29 January 2025: Isobel Romero-Shaw

Speaker: Isobel Romero-Shaw (Cambridge)

Date: Wednesday 29 January 2025

Time: 15:00

Location: 3.21

Chemical evolution and binary stars: Implications for the distant Universe

Before gravitational-wave astronomy, we knew of a handful of stellar-mass black holes: those observable in X-ray emission as they accrete from a companion. Since the first gravitational wave was detected in 2015, the number of known stellar-mass black holes has rapidly increased. Binary black holes, observed via their gravitational wave emission as they inspiral and merge, now dominate the stellar graveyard. Almost 100 detections have been published by the LIGO-Virgo-KAGRA Collaboration, and there have been over 200 confident triggers in the ongoing fourth observing run. 

Despite the wealth of detections, the formation channels of binary black hole mergers remain a mystery: are the components born together as a stellar binary in isolation, evolving slowly over millennia via mass transfer and/or common envelope? Or do they become bound due to dynamical interactions in densely-populated environments, like star clusters and AGN disks?
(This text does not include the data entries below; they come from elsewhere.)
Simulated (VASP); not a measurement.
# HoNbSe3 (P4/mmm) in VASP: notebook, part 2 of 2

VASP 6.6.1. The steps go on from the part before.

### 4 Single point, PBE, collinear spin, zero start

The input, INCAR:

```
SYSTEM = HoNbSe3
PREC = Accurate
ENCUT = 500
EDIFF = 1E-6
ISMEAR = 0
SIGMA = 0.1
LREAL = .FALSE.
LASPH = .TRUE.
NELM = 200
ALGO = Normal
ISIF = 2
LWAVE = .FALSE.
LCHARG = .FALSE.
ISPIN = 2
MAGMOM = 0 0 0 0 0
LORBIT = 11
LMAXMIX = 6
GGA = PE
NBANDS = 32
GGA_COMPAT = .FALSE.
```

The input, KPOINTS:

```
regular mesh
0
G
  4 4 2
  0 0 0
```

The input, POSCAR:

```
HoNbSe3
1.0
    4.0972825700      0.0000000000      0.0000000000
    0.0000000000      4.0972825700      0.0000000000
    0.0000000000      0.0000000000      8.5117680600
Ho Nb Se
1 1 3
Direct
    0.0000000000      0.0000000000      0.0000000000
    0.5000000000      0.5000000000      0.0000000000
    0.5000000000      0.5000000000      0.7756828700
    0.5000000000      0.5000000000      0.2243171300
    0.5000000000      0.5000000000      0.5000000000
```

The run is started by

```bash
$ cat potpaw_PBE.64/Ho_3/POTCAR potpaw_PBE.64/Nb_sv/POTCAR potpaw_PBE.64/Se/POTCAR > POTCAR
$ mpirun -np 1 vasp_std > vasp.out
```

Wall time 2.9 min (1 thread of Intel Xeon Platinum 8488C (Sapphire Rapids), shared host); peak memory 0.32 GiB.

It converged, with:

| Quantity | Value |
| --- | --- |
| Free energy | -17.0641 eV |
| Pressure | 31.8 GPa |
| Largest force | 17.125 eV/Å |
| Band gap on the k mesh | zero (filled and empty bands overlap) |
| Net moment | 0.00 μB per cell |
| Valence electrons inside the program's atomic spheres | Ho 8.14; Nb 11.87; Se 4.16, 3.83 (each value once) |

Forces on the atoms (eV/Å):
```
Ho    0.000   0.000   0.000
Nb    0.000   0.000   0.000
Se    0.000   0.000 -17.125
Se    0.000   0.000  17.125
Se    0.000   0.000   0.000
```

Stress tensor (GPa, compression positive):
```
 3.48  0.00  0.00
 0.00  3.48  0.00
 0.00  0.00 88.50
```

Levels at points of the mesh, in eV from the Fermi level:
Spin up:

In this talk, I will unearth the varying emerging biographies of the stellar graveyard. I will explain how the lifetime of a binary black hole can be encoded in its gravitational-wave signal, particularly the signatures of its orbital eccentricity, masses, and spins, and address issues in translating these hidden messages. I will demonstrate that there is only a small overlap between the population of black holes observed in X-ray binaries and those observed with gravitational waves. I will also present new results that strengthen the hypothesis of a dynamically-formed subpopulation, and reveal novel binary and signal characteristics that will help illuminate formation channels for merging binary black holes with upcoming gravitational-wave detectors.